MBONGWANA STAR

Mbongwana_STAR

Mbongwana Star is a newly formed 7‐piece band from the Democratic Republic of Congo. Fifteen years ago Coco Ngambali and Theo Nzonza first formed a band, inspired by their love of Congolese rumba and its pantheon – Franco, Tabu Ley Rochereau and Pépé Kallé. That band, Staff Benda Bilili, made it big time: two major albums, a world tour and starring roles in the acclaimed film ‘Benda Bilili’. Inevitably, the big time hit right back. The band collapsed under the weight of its own success. But in the shanty-villages of Kinshasa, Africa’s third largest city, bands are recycled along with everything else.

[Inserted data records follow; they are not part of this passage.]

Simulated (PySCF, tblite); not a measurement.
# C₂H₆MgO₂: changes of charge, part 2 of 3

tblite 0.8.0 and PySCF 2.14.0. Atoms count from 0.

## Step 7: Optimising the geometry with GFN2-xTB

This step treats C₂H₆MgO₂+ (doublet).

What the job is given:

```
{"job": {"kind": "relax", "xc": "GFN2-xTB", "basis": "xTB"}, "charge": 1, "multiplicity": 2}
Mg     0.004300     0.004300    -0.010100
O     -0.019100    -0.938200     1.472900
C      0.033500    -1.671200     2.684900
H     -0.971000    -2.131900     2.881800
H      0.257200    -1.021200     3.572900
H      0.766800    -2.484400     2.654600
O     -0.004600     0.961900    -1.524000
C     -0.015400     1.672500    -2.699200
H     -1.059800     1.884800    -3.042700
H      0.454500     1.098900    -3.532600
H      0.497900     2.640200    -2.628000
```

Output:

Coco and Theo gathered up the necessary pars of a band from the younger generation, crammed them together and started belting out a shambles under the name Mbongwana Star; Mbongwana meaning change. Together with Liam Farrell, aka Doktor L, a maverick musician and producer from the Parisian hip-hop and electro scenes who produced Tony Allen’s “Black Voices, they found their punk influences.

The music that Coco and Theo played to Doctor L was vigorous -­ a heedless mass assault of percussion, guitars and voices on the edge of tearing itself apart with its own momentum.
Some form of collaboration seemed inevitable. The result became a fusion (“too smooth and seamless a word for this angular hodgepodge”, according to The Guardian) of traditional Congolese rhythms with a big fistful of European post-punk bass and busted electronics. “Afrobeat with a solid steel casing”, says Fact Magazine.

So this isn’t what you would expect from a Congolese band or even an African sound. Like the weird Congo Astronaut that haunts the first video ‘Malukayi (feat. Konono No.1)’, Mbongwana
Star is a naturally occurring, smashed-together combination of things that’s both unexpected and somehow inevitable.